Brian Hayward WEEKEND POST REPORTER haywardb@avusa.co.za

DISGRACED former Fidentia boss J Arthur Brown is preparing to do battle for the company he claims has been sunk by its curators, who say as much as R1,6-billion is missing and owed to investors, including thousands of widows and orphans.

In a rare interview, Brown, who started out as an instant lawn salesman in Port Elizabeth before heading to Cape Town to start financial services and technology company Fidentia, said he was in the process of mounting a legal battle against the “questionable curators” in a bid to have them removed, to save what was left of the company.

Brown, 38, along with his lawyer Rashad Khan, is busy preparing an application due to be presented to the Cape Town High Court early next month in which he requests that all the charges against him be consolidated, ending what he called “constant re-arrests for ambiguous allegations”.

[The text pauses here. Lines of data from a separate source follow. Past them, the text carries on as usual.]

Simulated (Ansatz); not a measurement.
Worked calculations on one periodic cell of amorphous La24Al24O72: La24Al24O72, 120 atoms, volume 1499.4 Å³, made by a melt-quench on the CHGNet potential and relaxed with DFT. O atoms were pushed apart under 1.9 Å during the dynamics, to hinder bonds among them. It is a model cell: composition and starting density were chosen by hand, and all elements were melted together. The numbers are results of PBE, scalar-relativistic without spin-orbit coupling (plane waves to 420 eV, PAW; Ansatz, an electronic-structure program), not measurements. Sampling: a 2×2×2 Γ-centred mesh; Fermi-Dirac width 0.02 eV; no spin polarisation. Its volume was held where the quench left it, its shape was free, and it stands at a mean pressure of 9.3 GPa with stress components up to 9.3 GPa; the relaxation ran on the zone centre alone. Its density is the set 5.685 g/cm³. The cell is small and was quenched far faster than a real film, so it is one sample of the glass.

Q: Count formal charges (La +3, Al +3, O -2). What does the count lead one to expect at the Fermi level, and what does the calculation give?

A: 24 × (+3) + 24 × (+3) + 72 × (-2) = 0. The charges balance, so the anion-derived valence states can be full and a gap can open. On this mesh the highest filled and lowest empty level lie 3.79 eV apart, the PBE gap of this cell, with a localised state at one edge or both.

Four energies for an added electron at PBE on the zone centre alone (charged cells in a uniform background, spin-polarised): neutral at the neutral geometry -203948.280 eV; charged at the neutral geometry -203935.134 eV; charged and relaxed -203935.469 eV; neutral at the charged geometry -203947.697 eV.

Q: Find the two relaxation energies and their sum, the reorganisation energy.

He is also asking the judge for a full- blown, independent investigation into how Fidentia curators Dines Gihwala and George Papadakis, appointed by the Financial Services Board (FSB) in February last year, have sold off Fidentia assets and companies at a fraction of their worth – in some cases as little as 10 per cent of their values prior to curatorship – in an attempt to recoup investors‘ money they say is missing.

“Under a normal curatorship, the investors are the claimants and must be given the first option with their investments, but (the curators) have been intent on knocking the companies down with no interest in preserving investors‘ money,” Brown said. “We have written the FSB many letters saying I am willing to show how to manage the assets and find the value to pay the investors. There was enough to pay the investors twice over (before curatorship).

“Instead, Mr Gihwala has said I am a nuisance. They did not understand or even accept our biz model.”

After about 22 months of curatorship, just over R300-million has been recovered.

One of the Fidentia-owned companies waiting for answers from curators is Antheru Investment Trust, consisting of about 200 entities, trusts, as well as private investments. According to trustee Herman Heydenrich, curators have kept mum about their non-payment to investors.

Brown also questioned the friendship between Gihwala and Finance Minister Trevor Manuel, as well as his friendship with former FSB head Robert Barrow, calling it a conflict of interests – accusations Gihwala has called “scurrilous and malicious”.

“I have known Trevor Manuel for many years. I do not regard him as a friend,” Gihwala said. “I have no close friendship with Rob Barrow as is being suggested. Mr Brown has frustrated the disposal process endlessly. We have sold assets at the highest possible price through a transparent process.”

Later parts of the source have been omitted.